Phong Au-Hong, a senior in entomology, has received a Fulbright Award to help support English language development in immigrant and refugee students living in Germany.
Au-Hong will teach as part of the Fulbright English Teaching Assistant (ETA) Programs, which place awardees in classrooms abroad to support local teachers. ETAs help teach English while serving as cultural ambassadors for the U.S.
Au-Hong is one of 140 ETAs chosen to teach in Germany during the 2018-19 academic year and one of only 19 selected for the “Diversity-Group,” which supports schools with a high proportion of students with immigrant/minority backgrounds.
This will not be Au-Hong’s first time in Germany. After graduating high school, he completed a one-year Congress Bundestag Youth Exchange Scholarship to study the German language and culture. In his sophomore year at UCR, he received a DAAD RISE scholarship to conduct research at Leuphana University in northern Germany, where he experienced firsthand the efforts of German students to support immigrants and refugees.

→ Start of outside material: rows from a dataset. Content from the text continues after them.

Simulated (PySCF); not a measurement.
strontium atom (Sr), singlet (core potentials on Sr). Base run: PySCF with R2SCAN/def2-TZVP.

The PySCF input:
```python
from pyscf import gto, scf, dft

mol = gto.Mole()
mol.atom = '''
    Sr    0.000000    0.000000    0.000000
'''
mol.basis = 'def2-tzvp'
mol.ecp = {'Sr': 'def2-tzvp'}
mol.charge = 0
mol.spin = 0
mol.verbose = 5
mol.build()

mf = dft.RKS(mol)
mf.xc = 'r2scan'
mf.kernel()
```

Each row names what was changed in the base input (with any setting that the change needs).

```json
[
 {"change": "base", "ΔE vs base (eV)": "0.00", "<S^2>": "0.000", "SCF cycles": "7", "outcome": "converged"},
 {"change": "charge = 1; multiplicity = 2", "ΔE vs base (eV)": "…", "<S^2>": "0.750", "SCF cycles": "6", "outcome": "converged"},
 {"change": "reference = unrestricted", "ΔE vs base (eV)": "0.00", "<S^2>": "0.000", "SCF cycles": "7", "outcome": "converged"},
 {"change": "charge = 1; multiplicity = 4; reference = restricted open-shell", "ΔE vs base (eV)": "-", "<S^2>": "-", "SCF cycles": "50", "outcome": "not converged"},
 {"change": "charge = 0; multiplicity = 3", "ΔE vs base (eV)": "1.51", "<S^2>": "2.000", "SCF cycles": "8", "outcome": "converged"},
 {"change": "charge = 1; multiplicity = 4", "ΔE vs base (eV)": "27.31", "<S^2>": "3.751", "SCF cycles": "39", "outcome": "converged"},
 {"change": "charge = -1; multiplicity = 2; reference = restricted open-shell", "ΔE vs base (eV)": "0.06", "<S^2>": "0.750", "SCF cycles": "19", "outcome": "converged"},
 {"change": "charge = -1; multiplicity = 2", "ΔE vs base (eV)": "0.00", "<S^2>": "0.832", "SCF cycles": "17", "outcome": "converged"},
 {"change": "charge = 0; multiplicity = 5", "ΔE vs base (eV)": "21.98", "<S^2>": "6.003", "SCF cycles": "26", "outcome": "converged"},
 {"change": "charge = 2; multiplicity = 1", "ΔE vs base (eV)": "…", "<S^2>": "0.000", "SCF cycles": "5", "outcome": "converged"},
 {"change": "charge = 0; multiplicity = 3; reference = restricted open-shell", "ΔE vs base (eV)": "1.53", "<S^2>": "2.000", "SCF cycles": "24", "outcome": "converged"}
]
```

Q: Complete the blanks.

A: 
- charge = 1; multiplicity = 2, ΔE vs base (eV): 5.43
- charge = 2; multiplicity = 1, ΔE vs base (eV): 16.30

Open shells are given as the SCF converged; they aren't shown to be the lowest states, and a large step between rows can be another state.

Inspired by what he saw, Au-Hong returned to California and founded the Refugee Empowerment Project to address structural barriers faced by Afghan refugee women in Riverside. The project is funded by the Strauss Foundation and the Critical Refugee Studies Collective with support from a local nonprofit, Glocally Connected.
“As a Vietnamese immigrant myself, I believe the Fulbright program will allow me to continue my work igniting social change for immigrant and refugee communities. This experience will solidify my future career goal of working in a public health setting to address the needs of marginalized communities,” Au-Hong said.
The highly competitive Fulbright Program is an international educational exchange program for research and study abroad that seeks to increase understanding between the United States and the 160 countries it engages with. Nearly 18,000 Americans have traveled overseas as part of the ETA program, impacting an estimated 18 million people around the world.
Au-Hong will teach in Germany from September 2018 to June 2019. The award includes a monthly stipend, all travel costs, and the opportunity to attend a mid-year meeting in Berlin with other recipients.